An aggregate function or clause takes a group of records (which could be an entire table or a subgroup in that table) and from all the values for a field in that group computes one or more resulting values. For example, the aggregate function Sum(<field>) takes all values for a given field in the group, sums them and returns the sum. The aggregate function Avg(<field>) returns the average of values for a field in the group. Aggregates ignore NULL values.
Using aggregates is easy: given a table called Expenses that has a field called Payment if we want to know the sum of all payments and the average of all payments we can write:
SELECT Sum(Payment), Avg(Payment)
FROM Expenses;
Aggregates include Sum, Avg, Count, Max and Min. Max and Min aggregates work for dates and strings and also for uuid and binary values. Max and Min aggregates work for xN vector values. See also the SQL Functions and INLINE topics for examples.
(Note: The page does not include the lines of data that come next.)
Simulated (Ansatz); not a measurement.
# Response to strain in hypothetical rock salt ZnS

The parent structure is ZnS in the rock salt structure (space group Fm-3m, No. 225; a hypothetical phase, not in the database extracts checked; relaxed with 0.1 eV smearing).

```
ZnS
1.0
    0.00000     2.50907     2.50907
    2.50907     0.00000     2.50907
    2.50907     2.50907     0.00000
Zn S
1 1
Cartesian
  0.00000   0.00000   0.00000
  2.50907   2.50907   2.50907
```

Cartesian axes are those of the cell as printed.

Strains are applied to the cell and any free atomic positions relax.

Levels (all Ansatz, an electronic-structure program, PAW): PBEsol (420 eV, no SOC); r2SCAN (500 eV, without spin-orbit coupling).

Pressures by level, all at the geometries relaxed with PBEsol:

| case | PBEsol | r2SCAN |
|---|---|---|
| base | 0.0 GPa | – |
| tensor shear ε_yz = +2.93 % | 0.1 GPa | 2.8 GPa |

Aggregates are often used with the GROUP BY clause, which creates subgroups from a table. The aggregate can then operate on each subgroup to create the desired aggregate summary of the record values in that subgroup. If our Expenses table has a field called Payment and a field called Job that give payments made for each job that was done, we can get a list of each job category and the sum of payments for each job subgroup with:
SELECT Job, Sum(Payment)
FROM Expenses GROUP BY Job;
If there is no GROUP BY clause, the aggregate function will operate on the entire table. See the GROUP BY, COLLECT, and SPLIT Tutorial topic for aggregate examples using COLLECT and Sum together with GROUP BY.
Most aggregates are so simple and obvious, like Sum, they do not require additional commentary. The following notes discuss aggregates that are less obvious or have nuances in their use.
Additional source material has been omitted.